CSA Explains… Disaster Recovery
While many of us are considering how to automate more business processes, create more intelligent appliances, and integrate more technology into our society, a few firms are solving the issues of what to do when these systems fail. At the CSA Explains … Disaster Recovery on 25 October 2002, David Chapa of DataStaff, Brian Wolfe of Laurus Technologies, and David Dickerson of Veritas described the varying levels of service available through different Disaster Recovery approaches.
The business objective of Disaster Recovery is to manage system outages. For individuals, this is often accomplished by backing up our data onto a zip-drive or networked storage disk. For enterprises though, the process is complicated by larger applications, larger databases, higher transaction volumes, less lost data, and quicker restore demands. To address these issues, Disaster Recovery must be planned and managed at the enterprise level.
According to Mr. Chapa, Disaster Recovery should be defined as restoring a business to a predetermined operating level. For instance, What are the service level expectations following an outage? The Disaster Recovery plan should include contact lists, task lists, and an operational manual. Managers should keep in mind that the company’s best DBAs may not be available when disaster strikes.

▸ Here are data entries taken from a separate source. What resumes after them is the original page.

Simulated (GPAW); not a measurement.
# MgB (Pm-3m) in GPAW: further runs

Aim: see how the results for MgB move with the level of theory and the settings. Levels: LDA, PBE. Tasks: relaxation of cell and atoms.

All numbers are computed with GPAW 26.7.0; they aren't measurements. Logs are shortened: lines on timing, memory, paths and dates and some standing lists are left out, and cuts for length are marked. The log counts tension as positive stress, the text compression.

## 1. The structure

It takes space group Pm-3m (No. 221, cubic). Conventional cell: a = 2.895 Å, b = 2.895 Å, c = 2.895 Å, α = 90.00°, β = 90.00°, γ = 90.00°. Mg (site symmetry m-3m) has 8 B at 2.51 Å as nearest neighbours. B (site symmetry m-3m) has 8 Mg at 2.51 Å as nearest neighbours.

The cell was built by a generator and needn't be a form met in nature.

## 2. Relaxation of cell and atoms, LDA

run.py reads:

Mr. Chapa went on to introduce some of the issues to a Back-up and Restore approach to Disaster Recovery. The goal of the back-up process is to take a snapshot of the data in a fast, compressed, and low bandwidth process. While back-up is important, it is restorability that defines success. Some firms find that they have backed-up the years of data to tape, but it would requires an inordinate amount of time to pull the data off the tape and restore the system to an operational state. While tape drives have been improving, some applications require storing the data to a separate disk drive to provide the speed required. Technologically, the industry has been evolving to sequentially solve the next bottleneck in this business process.
Mr. Wolfe followed with an introduction to the Replication approach to Disaster Recovery. Replication is defined by the action of geographically distributing identical data sets and keeping that data synchronized. There are three basic methods for replication: Synchronous, Asynchronous, and Hybrid Adaptive. In the synchronous approach, data is stored in the replica database at the same time it is stored in the application database. This is a form of mirroring the data. In an asynchronous approach, data is stored in the application database and is sent to the replica database to be stored. The process is completed when the replica database sends back a message stating that it has successfully committed the data to storage. In a hybrid Adaptive approach, software controls which of the two above approaches is used at any given time.
While both synchronous and asynchronous approaches preserve write order fidelity (writing the same data in the same sequence to different databases), the asynchronous approach suffers from lacking the most current data in the replicated database. The trade-off that forces Disaster Recovery teams to accept asynchronous replication is latency. As the geographical distance is increased between the application database and replication database, latency is introduced into they system. (Latency is the lag time between hitting save and waiting to take the next step.) For most enterprise applications, end users will not accept systems with 5 second latencies. As such, the replication processes must resort to asynchronous methods.
Mr. Dickerson concluded the discussion by introducing the topic of moving the entire application off site. Due to recent changes in the rules governing financial institutions institutions, banks must be able to withstand a metropolitan outage without loosing their systems. To accomplish this goal, firms are moving to “global clustering”, a method of replicating the entire application at different sites around the world. While companies can do this with in-house resources, Veritas has a product specific to this new market demand.
One of the best aspects of this presentation was observing how well each of these individuals coordinated their content. Each of the speakers and presenting companies have much broader value offerings that that which they were able to describe. Yet each industry participant worked together so as to provide the audience the breadth and depth on this otherwise hot and obscure topic.